Ether can be of two types:
- Symmetric ether – Having the same alkyl group at both sides of oxygen.
e.g. Di-isopropyl ether, Diethylether, Dimethyl ether.
- Asymmetric ether – Having two different alkyl groups at both sides of oxygen.
e.g. Ethyl Methyl Ether
Silver Halide
Silver halide is a compound formed by silver and halogens when silver and chlorine form a bond. The white precipitate formed is called silver chloride. And when silver and bromine form a bond, we call it silver bromide. It gives a creamy colour precipitate. When silver and iodine form a bond, we call it silver iodide, which gives a yellow colour precipitate.

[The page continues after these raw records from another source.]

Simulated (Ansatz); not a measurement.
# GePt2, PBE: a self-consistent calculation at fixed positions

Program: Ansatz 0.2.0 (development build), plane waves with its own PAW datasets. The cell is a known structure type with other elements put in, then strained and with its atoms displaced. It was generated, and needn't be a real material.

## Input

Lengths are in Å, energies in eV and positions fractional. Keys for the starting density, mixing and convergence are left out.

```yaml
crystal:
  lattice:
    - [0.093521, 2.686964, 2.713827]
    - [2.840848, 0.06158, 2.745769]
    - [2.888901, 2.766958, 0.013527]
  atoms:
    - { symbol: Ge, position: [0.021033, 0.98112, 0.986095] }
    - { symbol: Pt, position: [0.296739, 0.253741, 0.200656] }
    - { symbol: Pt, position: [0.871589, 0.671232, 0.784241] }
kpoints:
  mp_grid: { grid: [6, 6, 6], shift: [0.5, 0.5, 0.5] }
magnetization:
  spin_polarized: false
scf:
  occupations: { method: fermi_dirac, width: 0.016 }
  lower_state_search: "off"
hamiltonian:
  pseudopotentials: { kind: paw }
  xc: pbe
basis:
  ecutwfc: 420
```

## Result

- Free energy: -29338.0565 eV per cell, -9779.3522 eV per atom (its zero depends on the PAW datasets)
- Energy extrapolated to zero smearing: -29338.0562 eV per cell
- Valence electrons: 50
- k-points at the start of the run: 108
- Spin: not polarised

Reactions of different alkyl halides with dry silver oxide:
- 2CH3Cl +Ag2O —∆→CH3OCH3 + 2AgCl
- 2C2H5Cl +Ag2O —∆→ C2H5OC2H5 + 2AgCl
- 2CH3Br + Ag2O —∆→CH3OCH3 + 2 AgBr
- 2C2H5Br + Ag2O —∆→C2H5OC2H5 +2 AgBr
Mechanism
The SN2 mechanism executes this reaction. Carbon has a partially positive charge due to the difference in electronegativity between carbon and halogen. And silver oxide’s oxygen starts behaving like a nucleophile due to the presence of lone pairs. This oxygen attacks carbon and forms ether. When the halogen has a partial negative charge and silver a partial positive charge, they make a bond and form silver halide.
Limitations
(i) This method of ether preparation is most suitable for the formation of symmetric types of ethers.
Asymmetric ethers can not be produced by this method. To prepare asymmetric ether, we have to take two different alkyl halides as reactants. And then, the product is formed as a mixture of three compounds which are both symmetric and asymmetric.
(ii) Silver oxide should not be moist.
If moisture is present in the form of H2O, then the Ag2O forms AgOH silver hydroxide. And we wouldn’t be able to get the desired product. So dry silver oxide must be present.
Conclusion
Here, we have discussed alkyl halide, silver oxide, ether, silver halide, reactions with different alkyl halides with dry silver oxide, its mechanism, and limitations. Moreover, this is one of the most suitable methods of preparation for ether. We don’t need any specific catalyst or artificial environment to proceed with this reaction. We have to simply heat alkyl halides with dry silver oxide to form ether. But we should also always be aware of two limitations of this reaction. Only dry silver oxide can only be used, and only symmetric ethers are formed.